About the Boy Directly After

May 18, 2018

*sitting on the same damn hill, overlooking shitty YMCA*

 

I feel him before I see him. Either his Vans sneakers are quiet in the soft spring dirt or my mind’s too noisy to hear his footsteps approach, but suddenly I can sense him behind me.

“Hey, you okay?” he says softly. “You’ve been up here a while.”

I nod in the affirmative but my throat is clogged and I’m waterlogged.

“You’re crying.”

I laugh a little and turn my head to look back at him, as if to say, “You think?”

“Oh, man,” he says, looking at my face, and then gestures to the ground. “Sit?”

I nod.

He plops on the ground, sitting closer to me than the boy in the wrecked jeans. He’s loose-limbed in an effortless, lazy way and he threads his leg through mine, almost hooking me in place.

He holds out his hand. It takes me a minute to figure out that it’s a question.

I shake my head and turn my palms up, showing him hands covered in tears and snot and spring dirt and every kind of grossness.

We look at them and both kind of laugh.

“Those are some nasty hands, girl.”

He takes the worst of the hands anyway, and shoots me a sideways grin. “Didn’t figure you for a dirty girl.”

I crack up, but it’s snotcrylaugh and I try to hide my face in my shoulder. He’s always been able to make me lighter somehow.

He also has always been able to cut straight through my bullshit.

“He hurt your feelings,” he says.

“Shut up, asshole,” I say, face still in my shoulder.

“He hurt your feelings,” he repeats.

“I said, shut up asshole.”

“He hurt your feelings.”

I can’t say anything, just shake my head.

“Hey, I’m serious,” he says. “Look at me.”

He is so stupid earnest, this skater boy who looks like a little street punk, all blond spiky hair and checkered Vans.

So I do look at him, but I’m feeling mean about it. I also know that I’ve been crying so hard that my face looks like a jigsaw puzzle, and it’s humiliating.

“What?” I snarl. And of course, I can only look him in the eye for a millisecond before turning it to down to the grass.

He squeezes my dirt-crusted hand.

“Okay,” he says. “I can wait you out. I’m just going to sit here with you. But you’re talking to me. At some point.”

He bumps my knee with his. “I’m not scared of you, you know.”

Suddenly, all of the juice just runs out of me. All of the mean and the let’s keep this fence up and the very brave girl. It just all falls into the ground.
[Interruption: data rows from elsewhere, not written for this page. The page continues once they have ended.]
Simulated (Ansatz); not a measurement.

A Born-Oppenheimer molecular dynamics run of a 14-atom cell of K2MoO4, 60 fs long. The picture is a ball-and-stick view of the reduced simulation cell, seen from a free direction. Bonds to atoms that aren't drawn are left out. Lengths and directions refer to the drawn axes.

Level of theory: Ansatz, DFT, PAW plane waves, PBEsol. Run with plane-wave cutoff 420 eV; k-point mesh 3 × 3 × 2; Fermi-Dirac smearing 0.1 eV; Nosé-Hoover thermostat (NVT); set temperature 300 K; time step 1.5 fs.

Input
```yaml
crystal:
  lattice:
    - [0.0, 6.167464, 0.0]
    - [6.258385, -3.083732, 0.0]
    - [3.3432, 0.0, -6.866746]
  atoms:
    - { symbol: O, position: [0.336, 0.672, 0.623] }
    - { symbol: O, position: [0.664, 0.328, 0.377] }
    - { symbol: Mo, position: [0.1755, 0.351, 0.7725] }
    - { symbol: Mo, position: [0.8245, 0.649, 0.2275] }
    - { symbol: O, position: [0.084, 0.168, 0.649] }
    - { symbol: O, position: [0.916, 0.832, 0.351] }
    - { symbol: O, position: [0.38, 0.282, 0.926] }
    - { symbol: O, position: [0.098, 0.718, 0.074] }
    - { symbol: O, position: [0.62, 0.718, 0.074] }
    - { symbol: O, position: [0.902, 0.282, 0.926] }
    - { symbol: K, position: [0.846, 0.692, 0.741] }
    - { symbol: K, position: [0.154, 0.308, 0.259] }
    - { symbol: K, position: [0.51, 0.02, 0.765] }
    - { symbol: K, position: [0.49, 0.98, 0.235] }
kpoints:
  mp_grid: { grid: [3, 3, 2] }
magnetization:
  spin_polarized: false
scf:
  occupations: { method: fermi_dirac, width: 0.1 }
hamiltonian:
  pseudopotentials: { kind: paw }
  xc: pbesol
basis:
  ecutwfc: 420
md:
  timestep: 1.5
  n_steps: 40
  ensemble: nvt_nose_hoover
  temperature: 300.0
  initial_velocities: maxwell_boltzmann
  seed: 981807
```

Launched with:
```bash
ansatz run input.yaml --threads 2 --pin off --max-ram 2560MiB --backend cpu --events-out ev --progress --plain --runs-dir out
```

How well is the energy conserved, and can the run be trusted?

I collapse into myself and then into him. I bend and I break.

Just when you think you don’t have any tears left, you drench a boy’s gray t-shirt and gasp into the curve of his neck and shoulder.

He holds you longer and closer than you deserve.

He holds you, one hand around your waist and one cradling your neck, until you can breathe again. Until you can feel your own pulse under his fingers.

Until the sun starts to sink down, pink and all the shades of orange.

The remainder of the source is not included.